Reproducibility in Data Integration Through the Looking Glass

Webpage containing information on Delft-Data's paper about reproducibility in data integration

Description

Database research is facing a reproducibility crisis, despite the encouragement by multiple initiatives. The lack of open artifacts, most importantly data and source code, obstructs the validation of existing research hindering our community’s progress. We aim to evaluate the status quo of reproducibility in data integration, focusing on four data integration tasks: schema matching, schema mapping, entity matching and entity resolution.

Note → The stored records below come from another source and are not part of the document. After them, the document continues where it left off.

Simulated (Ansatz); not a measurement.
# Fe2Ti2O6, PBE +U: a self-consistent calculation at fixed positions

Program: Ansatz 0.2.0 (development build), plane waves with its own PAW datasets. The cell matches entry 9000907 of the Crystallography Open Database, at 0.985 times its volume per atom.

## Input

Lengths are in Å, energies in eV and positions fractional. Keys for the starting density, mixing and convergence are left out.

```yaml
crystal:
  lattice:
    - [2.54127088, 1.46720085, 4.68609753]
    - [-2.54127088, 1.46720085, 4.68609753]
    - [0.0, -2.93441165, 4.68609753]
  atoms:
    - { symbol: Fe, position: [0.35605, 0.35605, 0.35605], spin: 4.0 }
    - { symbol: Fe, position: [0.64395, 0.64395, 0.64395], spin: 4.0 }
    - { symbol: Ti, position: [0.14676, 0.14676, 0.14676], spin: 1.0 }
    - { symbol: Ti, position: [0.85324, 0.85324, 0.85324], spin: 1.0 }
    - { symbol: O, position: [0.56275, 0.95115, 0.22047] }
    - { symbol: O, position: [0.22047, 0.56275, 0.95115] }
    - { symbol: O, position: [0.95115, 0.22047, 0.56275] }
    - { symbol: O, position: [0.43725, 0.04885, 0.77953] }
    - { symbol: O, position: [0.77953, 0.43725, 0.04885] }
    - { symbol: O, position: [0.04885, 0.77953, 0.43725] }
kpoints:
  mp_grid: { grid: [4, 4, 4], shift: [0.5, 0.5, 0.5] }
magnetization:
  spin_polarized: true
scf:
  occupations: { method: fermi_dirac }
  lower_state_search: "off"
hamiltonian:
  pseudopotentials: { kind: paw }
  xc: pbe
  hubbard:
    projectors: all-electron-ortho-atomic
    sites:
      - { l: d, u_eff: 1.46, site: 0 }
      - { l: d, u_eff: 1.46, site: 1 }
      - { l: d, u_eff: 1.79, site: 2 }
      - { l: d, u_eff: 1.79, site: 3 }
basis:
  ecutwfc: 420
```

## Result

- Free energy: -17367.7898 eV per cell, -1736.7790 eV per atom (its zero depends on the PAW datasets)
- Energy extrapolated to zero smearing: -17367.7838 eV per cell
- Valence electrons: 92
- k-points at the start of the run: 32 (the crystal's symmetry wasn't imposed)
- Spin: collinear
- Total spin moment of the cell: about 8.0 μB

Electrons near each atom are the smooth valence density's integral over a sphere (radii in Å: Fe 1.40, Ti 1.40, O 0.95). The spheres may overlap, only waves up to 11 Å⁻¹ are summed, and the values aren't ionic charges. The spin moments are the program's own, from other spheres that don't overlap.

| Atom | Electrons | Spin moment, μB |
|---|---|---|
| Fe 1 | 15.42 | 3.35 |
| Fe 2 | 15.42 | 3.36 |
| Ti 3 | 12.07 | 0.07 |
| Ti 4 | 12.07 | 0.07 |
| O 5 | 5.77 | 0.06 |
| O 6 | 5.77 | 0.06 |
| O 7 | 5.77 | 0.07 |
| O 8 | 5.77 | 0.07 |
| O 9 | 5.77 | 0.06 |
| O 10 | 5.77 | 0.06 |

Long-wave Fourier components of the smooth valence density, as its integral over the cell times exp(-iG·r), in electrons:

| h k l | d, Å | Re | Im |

We investigated artifacts from 27 papers and measured their reproducibility. Apart from a thorough study of the current situation, we introduce a reproducibility checklist for data integration, and a newly proposed metric for assessing a research paper’s degree of reproducibility during the review process. This survey shows that less than 10% of the papers can be fully reproduced and that there are substantial differences in the degree of reproducibility among different data integration tasks. Beside the checklist and the metric, we also propose actionable steps to move forward.

Authors

Reproducibility checklist

The checklist is a projection of the minimum necessary to reproduce a paper in data management. We use three categories (method, data, experiment) that were also used in other adjacent domains such as Artificial Intelligence and Machine Learning.

Method variables

The variables from this category help a researcher understand the problem solved, the goal of the proposed method, and the methodology to achieve it.

Problem = The problem the research aims to solve is specified
Objective = The goal of the research is indicated
Contribution/Research Questions = The goal of the research is indicated
Research Methodology = The research methodology is described (the means on how to achieve the objective)
Pseudo-code = The pseudo-code exists in the paper (does not apply if the sourcecode is provided)
Parameters/Threshold description = The parameters used by the algorithms are described

Data variables

The role of the Data type variables is to describe the datasets used in a paper.

Experiment Data = At least one open-source available dataset is present or means on how to generate the data are provided
Ground Truth/Gold Standard = The ground truth is given or means on how to create it are indicated
Data Version(*) = The dataset version is provided
Parameters to create/export data(*) = The parameters to create/export the data are specified

Experiment variables

The variables from the Experiment type describe how experiments are conducted, including information about the environment, and the source code.

Source Code = The code is open-sourced and available
External Source Code(*) = The source code is not mentioned in the paper, but external re-sources are available upon search
Experiment Source Code = The URL to the open-source experiment code is given or the experimental pipeline exists in the source code)
Experiment Setup = Details about how the experiments were conducted such as testing specific parts of the solution, using a certain configuration, the metrics used are indicated
Parameters/Thresholds Value(*) = The values for the parameters are provided
Hardware Specification = The description of the machine(s) used for experiments is present
Runtime = The indication of how long does the algorithm run on the specified hardware

Metric

The metric proposed is purely an indication of the amount of details available and missing. Therefore, for each category, compute the percentage of the variables with True and False values.

How to move forward

Create workshops and challenges about reproducibility.
Collaborate with open source software.
Invest effort in hosting the data and artifacts in long-term storage as we do for the papers.
Help change the culture! Use the checklist to publicly show the reproducibility level of your paper, encourage PhD students to work on making their artifacts openly available and reproducible.